None of the officers need be a member of the Board nor stockholders of the
Corporation. Thereafter, the Board of Directors at its first meeting after each
annual meeting of stockholders shall choose the officers for the ensuing year.
The officers of the Corporation shall hold office until their successors are
chosen and shall qualify.

               SECTION 2.   PRESIDENT. The president shall be the chief
executive officer of the Corporation, shall preside at all meetings of the
stockholders and the Board of Directors, shall have the general and active
management of the business of the Corporation and shall see that all orders and
resolutions of the Board of Directors are carried into effect. The president
shall also perform such other dudes and exercise such other powers as the
By-Laws may provide or the Board of Directors may assign.

               The president shall execute bonds, mortgages and other contracts
requiring a seal, under the seal of the Corporation, except where required or
permitted by law to be otherwise signed and executed and except where the
signing and execution thereof shall be expressly delegated by the Board of
Directors to some other officer or agent of the Corporation.

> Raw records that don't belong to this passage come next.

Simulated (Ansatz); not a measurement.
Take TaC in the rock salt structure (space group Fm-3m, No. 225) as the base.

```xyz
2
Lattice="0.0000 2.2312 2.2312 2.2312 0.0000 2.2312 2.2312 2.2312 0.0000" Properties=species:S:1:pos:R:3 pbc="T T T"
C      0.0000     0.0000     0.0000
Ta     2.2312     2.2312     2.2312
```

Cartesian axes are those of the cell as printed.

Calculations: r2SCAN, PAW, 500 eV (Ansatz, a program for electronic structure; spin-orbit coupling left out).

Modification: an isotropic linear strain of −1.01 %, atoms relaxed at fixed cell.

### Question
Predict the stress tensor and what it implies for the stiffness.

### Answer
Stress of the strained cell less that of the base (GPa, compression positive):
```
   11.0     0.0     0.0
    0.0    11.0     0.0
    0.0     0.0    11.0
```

               SECTION 3.   VICE PRESIDENT. Vice presidents, when elected, shall
have such powers and perform such duties as the president or the Board may from
time to time assign and shall perform such other duties as may be prescribed by
these By-Laws. At the request of the president, or in case of his absence or
inability to act, the vice president, so appointed, shall perform the duties of
the president and, when so acting, shall have all the powers of, and be subject
to all the restrictions upon, the president.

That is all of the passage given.